William Eichler 12 September 2025

Better Results, Smarter Spending: AllChild in Wigan

Better Results, Smarter Spending: AllChild in Wigan image
© Dusan Petkovic / Shutterstock.com.

Wigan Council and AllChild are proving that long-term, community-driven programmes can improve outcomes for children while reducing pressure on local services and public spending. LocalGov finds out more.

The challenge

Like many local authorities, Wigan Council faces a number of systematic pressures: increasing demand on children’s services, rising costs, and fewer resources. These challenges make it harder to invest in the kind of preventative, personalised, and collaborative support that communities have long called for.

In Leigh and Atherton, the Council is piloting a new approach with AllChild - one that improves outcomes for children and families while also seeking to reduce long-term pressures. The partnership is testing new ways of working, such as providing young people with trusted relationships and building stronger links across the system.

‘Wigan are proud to be the first Local Authority outside London to offer the AllChild programme to our children, families and schools,’ said Colette Dutton, director of Children’s Services, Wigan Council.

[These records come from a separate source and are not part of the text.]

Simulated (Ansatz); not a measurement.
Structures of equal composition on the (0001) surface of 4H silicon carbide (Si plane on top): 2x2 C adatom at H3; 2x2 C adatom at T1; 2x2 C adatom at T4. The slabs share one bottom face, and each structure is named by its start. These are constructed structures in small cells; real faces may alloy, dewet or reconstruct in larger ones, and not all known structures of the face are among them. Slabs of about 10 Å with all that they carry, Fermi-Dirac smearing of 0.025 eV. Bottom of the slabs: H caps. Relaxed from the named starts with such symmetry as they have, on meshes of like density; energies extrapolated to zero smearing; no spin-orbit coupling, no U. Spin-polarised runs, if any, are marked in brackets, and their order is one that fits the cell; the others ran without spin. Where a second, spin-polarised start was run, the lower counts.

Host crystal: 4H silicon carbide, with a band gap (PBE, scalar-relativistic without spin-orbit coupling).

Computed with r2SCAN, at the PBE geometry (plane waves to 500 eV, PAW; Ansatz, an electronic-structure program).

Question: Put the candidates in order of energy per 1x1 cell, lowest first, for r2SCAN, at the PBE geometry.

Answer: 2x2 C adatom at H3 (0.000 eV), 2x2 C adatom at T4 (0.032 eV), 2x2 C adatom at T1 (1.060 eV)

‘In supporting our Progress with Unity missions of “Creating fair opportunities for all children, families, residents and businesses” and “Making our towns and Neighbourhoods flourish for those who live and work in them”, AllChild worked closely with our communities, local authority and education leaders to coproduce an approach aligned with the borough’s needs. This has been supported by a blend of philanthropic funding, alongside investment from the local authority and schools. Families have welcomed the support, and we particularly value that the approach is built on children and link workers developing trusted relationships over a two-year period to improve attendance, attainment and inclusion. AllChild have also engaged community-based organisations as delivery partners, recognising their vital role in sustaining the programme.’

Why this partnership is different

Too often, interventions are short-term and shaped by funding cycles rather than community priorities. Services can feel fragmented detached both from each other and from the families they intend to support.

The Wigan/AllChild partnership takes a different path. Over 18 months, the council and AllChild worked with families, young people, headteachers, local leaders, and community organisations to co-design a programme rooted in local needs. Each child and family takes part in a two-year journey of support, but the partnership itself is designed to deliver sustainable, long-term impact across the borough.

Each child and family are supported by a dedicated link worker – an individual who builds trust, helps set achievable goals, and connects them with the right mix of support and opportunity delivered in school and in the community by the link worker, specialist partners and local organisations. The focus is on preventing the development of more serious problems, not reacting to one crisis at a time.

A model designed for local authority pressures

The partnership’s blended funding and outcomes-based model is designed to deliver value for money while addressing structural barriers:

• Early action – supporting children to stay in school, reducing exclusions, avoiding escalation into statutory services, and meeting some SEN needs without requiring an EHCP.

• Shared investment and outcomes focus – the council contributes a portion of programme costs, with schools and philanthropy also paying in. Payments are only made when real impact for young people is evidenced, reducing the need for large upfront spend and giving partners greater flexibility to adapt support as needs change.

Strengthening communities – harnessing the assets of local voluntary organisations while building stronger connections between schools, families, and services.

Whole-system working – fostering collaboration across the council, schools, and VCSE partners.

• Changing the system – recognising that better life chances for young people require reshaping the structures that support them to meet their multi-faceted needs.

Progress in year one

By July 2025, 250 children and families had completed their first year. Although this is only the halfway point in a two-year programme, early results are encouraging:

• More children are attending school regularly.

• Participants report improved emotional wellbeing and confidence.

• Families, schools, and local services are working more closely together.

• 94% of children took part in the programme as regularly as planned – attending sessions consistently and staying actively involved throughout the year. This shows a very high level of participation and commitment.

These outcomes mean fewer exclusions, reduced escalation into children’s services, and a more sustainable approach to SEN support – helping Wigan manage demand and long-term cost pressures.

National recognition

In July, Chancellor of the Exchequer Rachel Reeves, Secretary of State for Culture, Media and Sport Lisa Nandy MP, and Makerfield MP Josh Simons visited Westleigh Methodist Primary, one of the partner schools. They met children, staff, and programme partners, including AllChild’s North Regional Director Jenny Muter, to see how the approach works in practice and launched the Government’s new national, outcome-based fund, the Better Futures Fund.

Looking ahead

With a second cohort of children already joining the programme, Wigan Council and AllChild are expanding to reach more children, families, and schools this year. The ambition is to deepen local impact and demonstrate how place-based, long-term partnerships can improve outcomes for children while helping councils use resources more effectively.

Louisa Mitchell MBE, CEO, AllChild commented: ‘It’s been a promising start in Leigh & Atherton, thanks to all our brilliant and dedicated partners, our fantastic AllChild Regional Director Jenny Muter, and the AllChild team. We’re excited to be welcoming new children, families, schools, and organisations into the partnership this year.’